[North Europe] Email processing delays due to Microsoft power issues
Incident Report for CodeTwo
Postmortem

Email delivery delays that affected a subset of users in North Europe were caused by power issues in the Microsoft datacenter in Dublin. Even though the servers where CodeTwo services are hosted were not directly impacted, most of our clusters were side-impacted by the outage, as the connectivity to all the clusters in this region was experiencing stress or downtime. Our high availibility secondary services in this region were partially impacted as well, which led to email processing delays for some tenants and created bottlenecks in the mail transport pipeline before our failover systems hosted on unaffected nodes kicked in to mitigate the problem for affected users.

Our failover services mitigated the problem completely within minutes. When the entire datacenter was fully operational, we switched back to primary services.

For more information, please read the RCA provided by Microsoft:

Incident Summary:

Between 15:40 and 16:20 UTC on 23 Mar 2020, a subset of customers North Europe may have seen errors connecting to resources hosted in this region.

Root cause:

During an electrical switching procedure that was being performed on a construction site that shares utility power with one of our operational datacenters, an incorrect process was followed. Due to this improper switching, a large voltage sag was seen by our operational datacenter. While there was no loss of power to server racks, the event led to a subset of servers within a single storage scale unit to experience a reboot event. The rebooting of the various servers led to some of the region’s Storage subscriptions and their associated Azure services to be unreachable while the systems recovered.

Mitigation:

As this was a transient power sag event, the Storage servers were allowed to automatically recover.

We sincerely apologize for the impact to affected customers. We are continuously taking steps to improve the Microsoft Azure Platform and our processes to help ensure such incidents do not occur in the future. In this case, this includes (but is not limited to):

  • Evaluate server hardware to determine the cause of rebooting.
  • Partner with the construction company to ensure that they understand the impact they caused and they take steps to ensure that all electrical work on the shared utility service follows correct procedures.

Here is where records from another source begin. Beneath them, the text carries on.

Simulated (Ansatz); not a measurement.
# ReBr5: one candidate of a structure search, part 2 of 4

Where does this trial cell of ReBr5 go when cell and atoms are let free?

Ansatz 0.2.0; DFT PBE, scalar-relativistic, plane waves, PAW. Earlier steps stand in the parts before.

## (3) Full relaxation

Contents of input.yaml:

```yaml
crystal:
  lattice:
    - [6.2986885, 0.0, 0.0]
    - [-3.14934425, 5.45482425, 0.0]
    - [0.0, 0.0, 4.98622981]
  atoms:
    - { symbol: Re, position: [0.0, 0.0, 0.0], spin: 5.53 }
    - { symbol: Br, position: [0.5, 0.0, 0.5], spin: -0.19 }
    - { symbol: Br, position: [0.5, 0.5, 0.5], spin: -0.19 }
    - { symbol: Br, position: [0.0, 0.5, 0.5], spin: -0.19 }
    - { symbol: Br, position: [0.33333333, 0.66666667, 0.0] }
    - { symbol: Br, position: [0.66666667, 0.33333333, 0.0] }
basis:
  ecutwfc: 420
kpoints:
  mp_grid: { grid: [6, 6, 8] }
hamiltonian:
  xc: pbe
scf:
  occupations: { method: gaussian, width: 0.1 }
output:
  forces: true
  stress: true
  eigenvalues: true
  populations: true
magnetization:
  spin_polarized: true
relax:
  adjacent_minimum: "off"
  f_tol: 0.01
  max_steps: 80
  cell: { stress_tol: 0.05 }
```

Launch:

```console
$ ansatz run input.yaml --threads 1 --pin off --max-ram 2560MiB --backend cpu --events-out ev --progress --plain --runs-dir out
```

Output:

We apologize for any inconvenience this may have caused.

Posted Mar 26, 2020 - 12:18 CET

Resolved
The incident has been resolved. An RCA will be provided later. Please accept our apologies for the problem.
Posted Mar 23, 2020 - 17:45 CET
Monitoring
The issue has been mitigated. All emails are now delivered with no delays. We're monitoring the services actively to see if everything is working correctly. We’re also working with Microsoft Premier Support Team find out what caused the problem.
Posted Mar 23, 2020 - 17:36 CET
Identified
The issue has been identified and a fix is being implemented.
Posted Mar 23, 2020 - 17:29 CET
Update
We are continuing the investigate the issue with network quality within Microsoft datacenters in North Europe. A subset of users may experience delayed email delivery. Signatures are added correctly.
Posted Mar 23, 2020 - 17:23 CET
Investigating
We are currently investigating this issue.
Posted Mar 23, 2020 - 17:11 CET
This incident affected: North Europe (Mail flow).